Within weeks or days, WikiLeaks supremo and now TV host Julian Assange will find out from the UK Supreme Court whether he is to be extradited to Sweden for further questioning on four accusations (no charges have been laid) on sexual matters — two misdemeanour “annoyance” accusations, one of sexual coercion and one of third degree sexual assault/rape.

Now, in a case already mired in controversy, new evidence has come to light, which suggests that the testimony of one of the complainants has been fabricated in order to supply sufficient evidence to “fit” a criminal charge.

Comparison between the evidence given by Anna Ardin, the complainant attached to the first three accusations, and the legal wording of the key complaint by her against Assange, show that it is suspiciously similar to a paragraph in a high-profile 2009 Amnesty International Report on sex crimes in the Nordic countries.

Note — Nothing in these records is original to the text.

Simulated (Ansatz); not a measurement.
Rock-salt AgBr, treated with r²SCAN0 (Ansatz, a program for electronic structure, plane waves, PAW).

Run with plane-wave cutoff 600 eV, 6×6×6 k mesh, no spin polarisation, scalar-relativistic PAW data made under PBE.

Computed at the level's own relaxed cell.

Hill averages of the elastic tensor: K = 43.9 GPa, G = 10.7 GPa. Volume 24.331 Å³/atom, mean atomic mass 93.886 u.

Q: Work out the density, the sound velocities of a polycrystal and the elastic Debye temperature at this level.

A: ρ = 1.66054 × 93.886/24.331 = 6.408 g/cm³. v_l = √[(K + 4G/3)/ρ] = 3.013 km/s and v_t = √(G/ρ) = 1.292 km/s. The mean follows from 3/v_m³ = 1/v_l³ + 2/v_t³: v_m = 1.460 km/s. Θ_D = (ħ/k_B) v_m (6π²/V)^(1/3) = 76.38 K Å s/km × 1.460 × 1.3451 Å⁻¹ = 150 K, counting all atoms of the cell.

The passage in question is significant because it establishes the minimum degree of physical coercion required to make a felony charge of sexual coercion in Sweden.

Here is the passage from the Amnesty report, first published in 2009:

“In Norway and Sweden, the letter of the law allows even slight use of force to be interpreted as constituting r-pe: it may be sufficient for the perpetrator to “impede the victim’s movements” for example by holding the victim’s arms to pin her/him down, by applying body weight or by forcing the victim’s legs apart.”

And here is the accusation made by the Swedish prosecutor, as part of the process of investigation, after the case was re-opened in September 2010:

Claimed offence one:

“On 13th-14th August 2010, in the home of the injured party [AA] in Stockholm, Assange, by using violence, forced the injured party to endure his restricting her freedom of movement. The violence consisted in a firm hold of the injured party’s arms and a forceful spreading of her legs while lying on top of her and with his body weight preventing her from moving or shifting.”

Ardin’s evidence, which forms the ostensible basis of the above accusation, follows the itinerary of the Amnesty paragraph fairly closely (I’ve excerpted it below)*.

The similar nature of the accusations in the Amnesty report and Ardin’s evidence (something that sites such as have earlier pointed to), is significant due to both the atrocious and corrupt and/or incompetent conduct of the investigation of Assange, and of the wider political context in which the accusations have been made.

In summary (a detailed account is below), the near identikit police record/accusation/Amnesty report come amidst a police investigation characterised by an investigation begun peremptorily by an untrained prosecutor, dismissed the next day by a senior prosecutor, reinstated by a prosecutor known for advocating the expansion of the “s-x crimes” remit, following the involvement of former government ministers as legal counsel, the destruction and alternation of evidence by Anna Ardin, allegations of police coercion by the other complainant (Sofia Wilen), the close involvement of a police officer, Irmeli Krans, who was a political associate of Ardin’s in the initial investigation, her public commenting on the process (during prosecution), and a reprimand and investigation by the police board, and conflicting evidence of collusion between the complainants and others in subsequent witness statements to the police.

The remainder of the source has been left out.